As its stands, this notebook distances the reader from the meat of this story, a technique that Allende has a hard time overcoming. It also creates a conflict with the author’s central strength, her voice. Maya may well be a “wise soul”, but she doesn’t by any stretch of the imagination read like a streetwise 19-year-old who’s just been shoved off on a year’s-long battle with drugs and alcohol against her will. She has too much wisdom, too much nuanced maturity, and too deep an understanding of people, qualities that read more like 70-year-old Allende instead of her character.
So 19-year-old Maya’s 70-year-old soul itches to reflect on her young life as if writing a memoir. With a rueful and too-wise novelist’s duty, the story of Maya’s origins and childhood is delivered in useful and cleanly organized entries: why her parents are mostly out of the picture, how Nini and Popo are monumental figures in her life. Along the way, Maya acts as an international reader’s tourist guide to Chiloé’s desolate beauty and overlooked villagers with an energy and verve bereft of many 19-year-olds, studiously reporting anthropological details and historical curiosities. The islanders seem happy enough to live at a pace and philosophy that at first seems impossible to young Maya, fresh off the streets of Berkeley.
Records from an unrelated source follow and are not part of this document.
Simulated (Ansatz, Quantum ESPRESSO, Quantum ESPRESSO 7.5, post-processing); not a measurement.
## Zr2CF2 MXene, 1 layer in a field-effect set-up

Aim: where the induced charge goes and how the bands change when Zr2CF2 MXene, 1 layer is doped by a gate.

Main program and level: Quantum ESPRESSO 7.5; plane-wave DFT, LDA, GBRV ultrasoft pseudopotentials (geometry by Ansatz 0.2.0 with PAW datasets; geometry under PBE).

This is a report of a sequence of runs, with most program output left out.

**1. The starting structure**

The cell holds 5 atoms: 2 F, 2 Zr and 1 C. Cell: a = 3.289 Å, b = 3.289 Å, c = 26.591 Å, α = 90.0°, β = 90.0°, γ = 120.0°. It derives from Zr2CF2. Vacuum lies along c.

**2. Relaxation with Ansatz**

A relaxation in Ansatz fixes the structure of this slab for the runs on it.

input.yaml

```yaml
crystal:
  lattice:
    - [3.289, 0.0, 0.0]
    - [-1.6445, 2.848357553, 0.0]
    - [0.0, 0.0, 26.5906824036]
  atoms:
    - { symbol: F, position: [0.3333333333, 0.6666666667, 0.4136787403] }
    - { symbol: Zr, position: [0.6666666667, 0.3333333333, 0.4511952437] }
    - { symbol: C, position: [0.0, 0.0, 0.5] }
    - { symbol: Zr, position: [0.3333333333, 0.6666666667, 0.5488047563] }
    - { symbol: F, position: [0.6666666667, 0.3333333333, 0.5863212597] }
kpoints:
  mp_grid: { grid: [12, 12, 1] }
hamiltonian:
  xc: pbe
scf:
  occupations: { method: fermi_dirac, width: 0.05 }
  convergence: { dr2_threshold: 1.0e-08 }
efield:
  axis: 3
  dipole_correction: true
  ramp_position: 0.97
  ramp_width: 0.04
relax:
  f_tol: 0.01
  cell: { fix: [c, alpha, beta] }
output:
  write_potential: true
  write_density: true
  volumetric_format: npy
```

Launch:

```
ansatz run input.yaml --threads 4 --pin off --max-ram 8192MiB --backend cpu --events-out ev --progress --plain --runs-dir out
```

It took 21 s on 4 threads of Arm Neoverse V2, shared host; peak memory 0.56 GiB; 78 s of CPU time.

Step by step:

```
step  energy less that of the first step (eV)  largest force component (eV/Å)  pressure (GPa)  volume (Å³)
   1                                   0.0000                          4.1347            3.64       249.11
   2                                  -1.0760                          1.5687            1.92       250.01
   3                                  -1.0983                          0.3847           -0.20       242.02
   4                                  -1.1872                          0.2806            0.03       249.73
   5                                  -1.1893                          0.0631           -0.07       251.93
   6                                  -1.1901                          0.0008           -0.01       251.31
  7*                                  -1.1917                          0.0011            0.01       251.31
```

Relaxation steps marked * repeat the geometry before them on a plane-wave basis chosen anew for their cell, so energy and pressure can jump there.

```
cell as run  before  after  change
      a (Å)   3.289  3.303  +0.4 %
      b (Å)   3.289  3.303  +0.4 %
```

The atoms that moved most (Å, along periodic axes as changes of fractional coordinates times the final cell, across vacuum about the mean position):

What of those streets, the reader keeps asking, though not in a way that’s necessarily satisfying or compelling. Isn’t this recent past fresh in Maya’s mind, if not tormenting her with withdrawal? Armed with a compunction and resolve of a woman well beyond her years, Maya has conveniently tucked away her life-threatening addictions without so much as a temptation from the moment she arrives in Chiloé and the novel begins.
As the issues we expect to shape Maya’s personality turn out to be exposed authorial scaffolding instead of meaty young-adult challenges, a lingering irritation set in as the supposed notebook, itself less and less authentic, gets longer and longer.